In 2 Chronicles 25, we find Amaziah, king of Judah, going to battle against Edom. He originally hired a hundred thousand Israelites (from the Northern Kingdom) to fight with him, but was warned by a prophet that God was not with Israel and their soldiers would cause defeat for Judah. Amaziah heeded this word and sent them home. Then he went out and soundly defeated the Edomites, the sons of Seir, with the help of God.
Inexplicably, after the victory Amaziah took the gods of the defeated Edomites and began to bow down in worship to them. This brought a visit from what was surely a grizzled old prophet who said, “Why have you sought the gods of the people who have not delivered their own people from your hand?” Or to put it more simply, “Why are you worshipping gods who didn’t help the last people who worshipped them?”
It reminds me of much of modern day evangelicalism and fundamentalism. Many are reverting to efforts and methods that didn’t work the first time. These “gods” didn’t help the last people who used them. Why would we think they would help us?
History has shown that the great “new evangelical” promise didn’t work. The church of Jesus Christ is not stronger today than it was sixty years ago. Billy Graham didn’t usher in the kingdom. ECT and the forty year run-up to it did not restore brothers.

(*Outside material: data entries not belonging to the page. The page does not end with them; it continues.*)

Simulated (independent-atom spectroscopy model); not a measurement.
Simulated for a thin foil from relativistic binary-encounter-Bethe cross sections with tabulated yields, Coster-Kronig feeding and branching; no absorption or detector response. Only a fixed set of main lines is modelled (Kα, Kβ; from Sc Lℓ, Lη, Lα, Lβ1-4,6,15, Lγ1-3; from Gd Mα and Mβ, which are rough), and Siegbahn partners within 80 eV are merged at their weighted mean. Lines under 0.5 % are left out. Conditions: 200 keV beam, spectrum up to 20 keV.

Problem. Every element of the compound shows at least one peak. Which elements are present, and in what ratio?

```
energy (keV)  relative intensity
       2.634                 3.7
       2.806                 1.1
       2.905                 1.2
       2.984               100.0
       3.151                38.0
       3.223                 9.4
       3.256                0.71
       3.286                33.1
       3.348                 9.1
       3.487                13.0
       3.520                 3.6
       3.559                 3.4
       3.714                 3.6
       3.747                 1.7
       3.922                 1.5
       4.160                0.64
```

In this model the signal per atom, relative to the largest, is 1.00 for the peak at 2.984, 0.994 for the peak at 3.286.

Today there is greater confusion than ever about the gospel. There is more theological illiteracy and less discernment. Of course, the confusion about the gospel, theological illiteracy, and lack of discernment has always existed. But today, it exists in the church and not with the newly saved people from whom we should expect it. It exists in people who have been in the church long enough to know better.
Until we quit trying things that didn’t work the first time, there is little hope that anything will improve. We need a return to solid doctrinal preaching, combined with intense personal application that hits people in the face with the implications of the text of Scripture. We need to quit beating around the bush and avoiding people’s toes.
Amaziah’s response to what must have been a crusty old prophet sounds like a page right out of the modern church: “Have we appointed you a royal counselor? Stop.” Today, when someone dares to pipe up about the foolishness of trying to revive past failed methods, they are often greeted with disdain. They are accused of being old fashioned, judgmental, and the like. They are asked, “Who appointed you the judge over us?” The new generation surely knows so much better, don’t they? Surely the problem with the old ways was the attitudes and critical spirits of those who didn’t value unity in the body of Christ. There is no way the failure could rest with anyone else.
Such small-mindedness and historical ignorance will only perpetuate the problems faced by the modern church. God spare us from the failed tactics of the recent past.